I don't use term "Accuracy" in math sense.
I am doing OCR (Optical Character Recognition) of letters, and those sets represent values of how accurate characters have been recognized.
100 means perfect accuracy, 0 means none.
Whole set represent word, so if one set is {98,98,98} and another is {99,99,0} then {99,99,0} is more accurate.
OCR works with probability of recognition. Those numbers represent probability of recognition.
If I have some words with chars with probability of recognition {98,98,98,98} and {99,99,99,90} it's more certain that latter word {99,99,99,90} is probably correctly recognized, so I can't do simple mean of values. I have to compare those two sets in a manner that I have described.
As I stated in previous post, don't go into background of what I need, just answer me what I asked for, because I can't go into analysis why is so, I know why I am asking.

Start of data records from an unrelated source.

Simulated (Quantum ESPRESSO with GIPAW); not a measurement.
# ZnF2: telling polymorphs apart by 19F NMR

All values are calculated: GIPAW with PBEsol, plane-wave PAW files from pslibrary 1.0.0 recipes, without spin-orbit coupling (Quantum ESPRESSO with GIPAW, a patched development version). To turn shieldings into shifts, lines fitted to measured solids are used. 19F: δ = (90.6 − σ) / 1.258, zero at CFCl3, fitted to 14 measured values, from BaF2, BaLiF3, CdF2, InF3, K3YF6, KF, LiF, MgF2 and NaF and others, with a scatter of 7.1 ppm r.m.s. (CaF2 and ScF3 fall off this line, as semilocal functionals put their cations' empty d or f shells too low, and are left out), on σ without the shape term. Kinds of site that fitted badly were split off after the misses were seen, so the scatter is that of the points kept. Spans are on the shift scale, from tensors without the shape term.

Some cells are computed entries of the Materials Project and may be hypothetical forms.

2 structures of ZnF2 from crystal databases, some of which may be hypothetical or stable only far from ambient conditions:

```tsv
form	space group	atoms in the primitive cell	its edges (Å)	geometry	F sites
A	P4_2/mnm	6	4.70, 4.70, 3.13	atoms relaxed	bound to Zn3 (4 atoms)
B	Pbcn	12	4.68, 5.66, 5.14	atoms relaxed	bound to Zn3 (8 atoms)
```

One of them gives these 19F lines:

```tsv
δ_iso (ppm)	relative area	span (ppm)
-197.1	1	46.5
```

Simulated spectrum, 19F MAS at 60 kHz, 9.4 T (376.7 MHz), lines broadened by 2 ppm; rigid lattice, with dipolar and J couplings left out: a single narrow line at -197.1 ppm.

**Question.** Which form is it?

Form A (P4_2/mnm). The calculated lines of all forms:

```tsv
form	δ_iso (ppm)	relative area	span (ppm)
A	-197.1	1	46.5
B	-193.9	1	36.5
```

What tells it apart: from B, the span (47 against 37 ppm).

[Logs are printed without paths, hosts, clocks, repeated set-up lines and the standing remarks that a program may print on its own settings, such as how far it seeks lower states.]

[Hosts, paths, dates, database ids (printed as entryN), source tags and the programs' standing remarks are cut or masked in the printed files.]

The reason background matters is that in order to meet your needs,
we need to know exactly what your needs are. When people ask what kind of average is "best", for example, I always have to ask about their
purpose, which typically depends on the
context of their question, which will determine what matters most. That's all that's happening here. What's
best can't be isolated from the specifics of what you are doing. And when people try to isolate a small part of a project, they usually don't get the right answer, because they are withholding information that they don't even realize is important.
So let's look at the facts as they have been gradually revealed. You have data representing the
probability that each letter in a word will be recognized correctly; I'll suppose that is because, say, the software recognizes A 99% of the time but Z 90% of the time, and you are mapping each letter in a word to its probability. A word made up of more easily-recognized letters,
and fewer easily-missed letters, is more likely to be correct; what you are asking for, then, is the
probability that a word with a certain set of letter probabilities will be correctly recognized.
If that is what you want (and it would have been
so much easier if you had said that at the beginning), then this is a basic probability problem. You are given p_i = P(letter a_i is correct), and want to know p = P(a_1 is correct
and a_2 is correct
and ... a_n is correct). That will just be the product of the probabilities, p = p_1 * p_2 * ... * p_n.
For your example, these are
- {98,98,98,98}: 0.98*0.98*0.98*0.98 = 0.922368
- {99,99,99,90}: 0.99*0.99*0.99*0.90 = 0.873269
So the former is in fact more likely to be recognized correctly, even though it has no 99's. Intuition is not always right. (That's why we have math ...)
Similarly, for your original example,
- [99,97,99,97,99,97]: .99*.97*.99*.97*.99*.97 = 0.885566
- [99,99,99,99,99,89]: .99*.99*.99*.99*.99*.89 = 0.846381
Again, the first is a little more likely to be correct (contrary to your guess), even though it has fewer 99's, because it has more high probabilities.
Does that sound like what you are looking for?
By the way, do you still think that {99,99,0} is more accurate? (If the last letter can't ever be accurate, can the whole word be accurate?)